What are the Different Types of Numbers? - Answers
The answers are in BOLD below.
NOTE: The transcript from the video is listed below the quiz for your reference.
1. Which family of numbers includes only the numbers 0, 1, 2, 3, ...?
- Real Numbers
- Whole Numbers
- Rational Numbers
- Natural Numbers
- Integers
2. Which two groups of numbers don't share any entries?
- Real and Irrational
- Integers and Natural
- Whole and Natural
- Real and Rational
- Rational and Irrational
3. Which classification of numbers do 1, 2, 3, 4, ... fall into?
- Real
- Integers
- Whole
- Natural
- All of the above
4. Which classification of numbers do 1/2 or -5/3 or 10/11 fall into?
- Whole Numbers
- Irrational Numbers
- Natural Numbers
- Rational Numbers
- Integers
5. Which classification of numbers includes all numbers?
- Integers
- Natural Numbers
- Irrational Numbers
- Rational Numbers
- Real Numbers
Learn all of the different types of numbers: natural numbers, whole numbers, integers, rational numbers, irrational numbers, and real numbers. This free video lesson teaches you how to classify any numbers you come across.
Natural Numbers
This is a lesson on the different classifications of numbers, which is basically a big word for just saying that numbers are part of families and numbers have different homes depending on what kind of number they are, just like people do.
On the numbers side of things, the most basic number is the number 1, and the most specific descriptor of where it lives is called the natural numbers. The natural numbers are all the numbers that you learn when you're a baby, like 1, 2, 3, 4, 5, 6 and on and on. The natural numbers are also sometimes call the counting numbers because they're the first numbers you learn how to count.
Whole Numbers
Back to me real fast, although I do live in Cupertino, Cupertino is part of Santa Clara County. This means that since I'm a resident of Cupertino, I'm also a resident of Santa Clara County. But the reverse isn't necessarily true, because not everyone that lives in Santa Clara County lives in Cupertino, so you have to be careful going back and forth.
Integers
Taking a step further back in my situation, Cupertino and Santa Clara County are both parts of California. Again, not everyone that lives in California lives in Santa Clara or, even more specifically, Cupertino. But if you live in Cupertino or Santa Clara, you're definitely living in California.
Taking a step out in terms of the numbers brings us to what are called the integers. Again, not all of the integers are whole numbers and natural numbers. But all of the whole numbers and natural numbers are integers. The integers now also add in the negatives: -1, -2, -3 and on and on in the negative direction as well.
Rational Numbers
Taking another step back with me, I think most people are aware that California is a state that is part of the U.S. So I am also a resident of the United States. Again, everyone that is a resident of California is also a resident of the U.S. But not everyone that lives in the U.S. lives in California.

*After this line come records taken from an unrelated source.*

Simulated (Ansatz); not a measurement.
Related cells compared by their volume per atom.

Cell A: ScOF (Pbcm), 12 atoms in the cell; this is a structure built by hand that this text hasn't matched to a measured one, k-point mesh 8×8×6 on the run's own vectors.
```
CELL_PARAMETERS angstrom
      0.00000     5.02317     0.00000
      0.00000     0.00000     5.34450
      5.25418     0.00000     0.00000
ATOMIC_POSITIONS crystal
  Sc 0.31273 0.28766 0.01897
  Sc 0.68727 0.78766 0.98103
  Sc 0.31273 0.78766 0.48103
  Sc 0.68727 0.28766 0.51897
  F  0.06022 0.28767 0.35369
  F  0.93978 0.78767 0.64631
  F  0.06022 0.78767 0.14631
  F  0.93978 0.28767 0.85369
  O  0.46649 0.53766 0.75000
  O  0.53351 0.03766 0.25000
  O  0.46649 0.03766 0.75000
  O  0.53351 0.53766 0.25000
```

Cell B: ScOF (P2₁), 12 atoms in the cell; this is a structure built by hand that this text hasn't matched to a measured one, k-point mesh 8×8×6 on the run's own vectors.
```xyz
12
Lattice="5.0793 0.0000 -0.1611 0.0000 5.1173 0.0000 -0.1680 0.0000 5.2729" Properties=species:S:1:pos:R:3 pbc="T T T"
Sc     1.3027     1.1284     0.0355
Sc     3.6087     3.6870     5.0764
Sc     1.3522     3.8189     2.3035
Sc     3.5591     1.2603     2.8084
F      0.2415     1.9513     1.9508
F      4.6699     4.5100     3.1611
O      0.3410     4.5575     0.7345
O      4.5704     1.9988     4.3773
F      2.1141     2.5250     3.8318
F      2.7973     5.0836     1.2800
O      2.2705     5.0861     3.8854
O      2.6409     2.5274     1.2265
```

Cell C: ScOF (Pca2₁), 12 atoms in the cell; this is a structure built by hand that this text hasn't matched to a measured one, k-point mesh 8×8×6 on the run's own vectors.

The list becomes a little bit harder to write but, again, you could imagine that there are a lot of different kinds of numbers in here. It's still true that all of the previous numbers we mentioned are rationals, but not all of the rationals, specifically these fractions, are part of the numbers in the integers, whole numbers or natural numbers.
Irrational Numbers
Now that we've taken where I live all the way out to the fact that I live in America, we probably shouldn't leave out the people that live in different countries. But they're in a different group. For people that live in Japan or France, for example, you're not living in America, so you're part of a separate group.
There's a similar thing going on with the numbers. There's a separate group of numbers that don't fit with the rest of these. Those are called the irrational numbers. Irrational numbers are all the numbers that can't be described as fractions.
There are a lot of different numbers like this. One of the ones you might have heard of is called pi, which is 3.14159... and that's as much as I know, but it does go on forever, and there is no way you can represent pi with a fraction to make it the exact right decimal. Another is the square root of 2, which is something like 1.4, but again, the decimal goes on forever and there's no fraction that can represent it.
These irrational numbers are their own group. They are not part of the rationals, or naturals or whole numbers; they are not related, but separate.
Real Numbers
I don't like ending the story on separatism. Regardless of what country you live in, we're all residents of the planet Earth. Numbers are the same way. They're happy and they like to be together. They all live under the banner of what are called the real numbers. The irrational and the rational come together, and with them combined, they form the real numbers.
Lesson Summary
To review, the most specific set of numbers are the natural numbers and they are 1, 2, 3 and so on and so forth. The next step out is the whole numbers, and you simply add 0 to the group; everything else stays the same. When we come to the integers, we add the negatives: -3, -2, -1, 0, 1, 2, 3. Next come the rational numbers, and the rational numbers give us the fractions.
The irrational are separate to this and they are the numbers that can't be fractions, like pi and the square root of 2. The real numbers bring the rational and the irrational together in one big set.